Thursday, May 21, 2009

I'll get you and your little dog to


When my life spirals out of control I have what I refer to as my 'vehicle' dreams. It's a dream about some type of vehicle and it is usually operated by me and totally out of control or on some collision path with disaster. I am constantly trying to figure out the meaning or underlying psychosis of my dreams.

I've read that it's not the dream but the repetitive theme of one's dreams. Cars or vehicles represent your life and when they are out of control so is your life. And with me that usually is the case and I begin trying to get my life back on track and rolling smoothly or at least with fewer bumps and road blocks.

Lately, I've been having dog dreams. Like my 100 pound shepard lying on the ever so skinny window ledge staring at me. As I look at him and wonder how did he ever jump that high with his bad hips and how did he get out of the fence? At that very instant with our stares being locked I wake up and there is the old boy staring at me through the sliding glass doors of the bedroom. Creepy at best.

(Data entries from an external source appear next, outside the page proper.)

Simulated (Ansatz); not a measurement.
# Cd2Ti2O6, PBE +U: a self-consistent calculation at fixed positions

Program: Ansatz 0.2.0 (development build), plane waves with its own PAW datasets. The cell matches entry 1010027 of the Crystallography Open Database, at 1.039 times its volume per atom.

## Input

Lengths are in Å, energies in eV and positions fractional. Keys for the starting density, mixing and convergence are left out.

The next night another bizarre dream about the Ronster Man. Last night was a little different - still a dog dream but not about my dog. My mind is working furiously this morning with an extra cup of coffee to see the correlation between my dog dreams. Are the dog dreams taking over for my vehicle dreams?

Life is spinning as usual, stress is precariously high, finances are shriveling and add the economic doom to my already floundering insecurities and I end up - just a mess. 'Going to hell in a hand basket'. Not quite sure the interpretation of that phrase but pretty sure I am edging toward that hand basket. Perhaps it is a hot air balloon basket and it will be uplifting and enjoying. Focus on the positive!!! Somewhere over the rainbow.....


My name is might-have been, I am also called no-more too-late - farewell. D. G. Rossetti.


At first this poetic piece seems to be overloaded with negativity, gloom and doom but I see it through my rose clouded glasses as an inspiration to keep my chin up and plod forward to my destination. This morning my destination is work and watching the hatchet fall. Ouch - maybe it won't be me. Rephrase that - It will not be me. Follow, follow, follow, follow - follow the yellow brick road. And the entire time Toto will be at my feet.